58
Again, a build file would select the number appropriate for a particular product.
Selection of versions of elements that have the same interface but different behavioral or quality
attribute characteristics. Selection can occur at compile or build time or, in some cases, even
runtime. Two selection mechanisms are static libraries, which contain external functions linked to
after compilation time, and dynamic link libraries, which have the flexibility of static libraries but defer
the decision until runtime based on context and execution conditions. By changing the libraries, we
can change the implementation of functions whose names and signatures are known.
These mechanisms produce wholesale changes at the architectural level. Other mechanisms can be
introduced that change aspects of a particular element. Changing the source code falls into this category.
More sophisticated techniques include the following:
In object-oriented systems, specializing or generalizing particular classes can achieve variation.
Classes can be written to admit a variety of specializations that can be written for various products
as necessary.
Building extension points into the element's implementation. This is a place where additional
behavior or functionality can be safely added.

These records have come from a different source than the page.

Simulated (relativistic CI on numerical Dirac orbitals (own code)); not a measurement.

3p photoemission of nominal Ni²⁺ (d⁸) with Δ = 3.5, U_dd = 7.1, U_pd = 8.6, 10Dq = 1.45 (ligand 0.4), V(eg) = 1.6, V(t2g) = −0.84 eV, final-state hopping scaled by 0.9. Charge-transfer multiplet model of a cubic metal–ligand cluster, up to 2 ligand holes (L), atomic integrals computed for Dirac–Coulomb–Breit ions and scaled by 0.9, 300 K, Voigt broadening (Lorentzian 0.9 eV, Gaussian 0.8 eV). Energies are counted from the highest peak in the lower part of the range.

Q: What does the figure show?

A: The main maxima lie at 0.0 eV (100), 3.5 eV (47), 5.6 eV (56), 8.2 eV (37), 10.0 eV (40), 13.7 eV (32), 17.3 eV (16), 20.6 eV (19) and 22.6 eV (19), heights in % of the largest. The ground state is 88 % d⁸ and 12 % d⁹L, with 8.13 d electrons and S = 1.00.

Variation can be accomplished by introducing build-time parameters to an element, a subsystem, or
a collection of subsystems, whereby a product is configured by setting a collection of values.
Reflection is the ability of a program to manipulate data on itself or its execution environment or
state. Reflective programs can adjust their behavior based on their context.
Overloading is a means of re-using a named functionality to operate on different types. Overloading
promotes code re-use, but at the cost of understandability and code complexity.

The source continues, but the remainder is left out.